I just finished watching Wong Kar-wai's "Ashes of Time Redux," the remastered 2008 re-release of the original 1994 wuxia melodrama. I'm conflicted about the film, and I need to try to write out why.

I'm conflicted because the film is truly beautiful. It is perhaps one of the most hauntingly beautiful films I have ever seen. It is less a traditional movie and more a sequence of moving impressions on celluloid. The aesthetic techniques are simple, relying on shadows, light, or framing, but they're used perfectly. Almost every scene has some kind of overtly aesthetic effect: mottled shadows dancing across rustic interiors with a single character lost in reflection; circular ripples in a desert oasis expanding outwards and dissipating across the mirrored sky; endless waves slowly swelling and breaking, an infinite field of blue motion lacking any solid foundation.

I don't know if the film falls in any genre of aesthetic style. The mottling, rippling, dappling, and other techniques used to infuse motion, light and shadow in the film feel distinctly Impressionist. The haunting mixture of emotion and vibrant natural scenery feel Expressionist. And the elements of Wu-Xia mastery, most notably the use of qi to create spectacular explosions in the water, or perhaps the epic struggle between a single lone swordsman and an infinite army of bandits, provide the film with moments of Magical Realism. These all contribute to the distinctly dreamy quality of the film, and after watching it I feel like I've woken up to a reality that is much less interesting than the film I just watched.

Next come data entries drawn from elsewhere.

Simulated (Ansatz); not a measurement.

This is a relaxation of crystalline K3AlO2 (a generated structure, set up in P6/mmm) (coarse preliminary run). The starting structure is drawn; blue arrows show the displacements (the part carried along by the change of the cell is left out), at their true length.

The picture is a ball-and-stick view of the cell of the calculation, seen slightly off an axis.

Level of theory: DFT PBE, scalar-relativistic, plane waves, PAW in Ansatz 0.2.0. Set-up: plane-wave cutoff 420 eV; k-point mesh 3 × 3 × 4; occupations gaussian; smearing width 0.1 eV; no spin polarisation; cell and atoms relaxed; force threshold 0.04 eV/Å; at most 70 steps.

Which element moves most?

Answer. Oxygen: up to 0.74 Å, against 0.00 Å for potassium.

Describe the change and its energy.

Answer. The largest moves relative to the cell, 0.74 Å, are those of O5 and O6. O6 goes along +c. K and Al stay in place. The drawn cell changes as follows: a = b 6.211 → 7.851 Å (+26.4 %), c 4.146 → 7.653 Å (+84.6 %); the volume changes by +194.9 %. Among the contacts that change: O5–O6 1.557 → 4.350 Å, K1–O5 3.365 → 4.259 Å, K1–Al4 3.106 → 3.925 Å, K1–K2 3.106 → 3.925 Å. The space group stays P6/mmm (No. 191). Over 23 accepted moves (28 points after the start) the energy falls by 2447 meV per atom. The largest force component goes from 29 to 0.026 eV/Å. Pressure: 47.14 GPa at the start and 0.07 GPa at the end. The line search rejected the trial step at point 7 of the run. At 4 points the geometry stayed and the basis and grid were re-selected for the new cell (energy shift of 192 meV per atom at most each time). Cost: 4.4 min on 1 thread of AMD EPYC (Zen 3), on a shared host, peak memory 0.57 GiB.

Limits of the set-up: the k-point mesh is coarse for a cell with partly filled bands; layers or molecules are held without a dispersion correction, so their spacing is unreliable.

Like a dream, it feels incomplete and haunting, with scenes that linger or shift without expectation. The characters divulge themselves almost entirely through minuscule, subtle expressions. There are moments of battle, but even these are captured in blurry swaths of action, like brush strokes rapidly slashed across a canvass.

Perhaps it is this dreamlike, impressionist quality that makes the film so difficult as well. The narrative is so elliptical and fragmented that I didn't really feel like I understood the importance of everything that was happening until maybe three-fourths of the way through the film. Once the pieces came together, it was stunning. Fortunately, I've seen Wong Kar-wai films before, and know they often avoid conventional story structures. This is one of the reasons I enjoy his films (like the films of Almodovar, which are also reliably unconventional). Even for Wong Kar-wai, however, I thought this narrative was particularly difficult. Much like a dream, characters appeared or disappeared often with little reason, or with reasons that materialized after the action, as if hastily constructed by the sleeping brain.

The irony is that, despite how much we tell ourselves to the contrary, isn't this how much of life actually works? We tell ourselves that we are fully aware of our actions at all times, or that we live according to carefully thought out plans. But the reality is that much of our rationality constructed world appears only after the fact, that people enter and leave our lives frequently, and often for reasons that ultimately are never fully clear. Like a dream, we put together the pieces after the fact, trying to make a coherent picture of the multitude of impressions and experiences from our waking lives. In this respect, the difference between dream and waking life is not so different. When we make the distinction based on the conventionally dichotomy of image versus "reality," then the we tell ourselves the difference is clear. But if we look at the issue in terms of desire, experience, and post-hoc rationalization, then the difference between dream and reality becomes wavering and thin.

Perhaps it is this quality that Wong Kar Wai was hoping to capture - the murky shiftings of desire and memory, and the way these filter and color our waking lives, like the mottled shadows rippling across the faces of his emotionally wounded protagonists. The ashes of time settle in our hearts like dust collecting on a mirror. We no longer see the world bright and clear like when we were young, but all becomes mixed and cloudy through our losses and regrets, until we no longer realize we have slipped fully into the dream.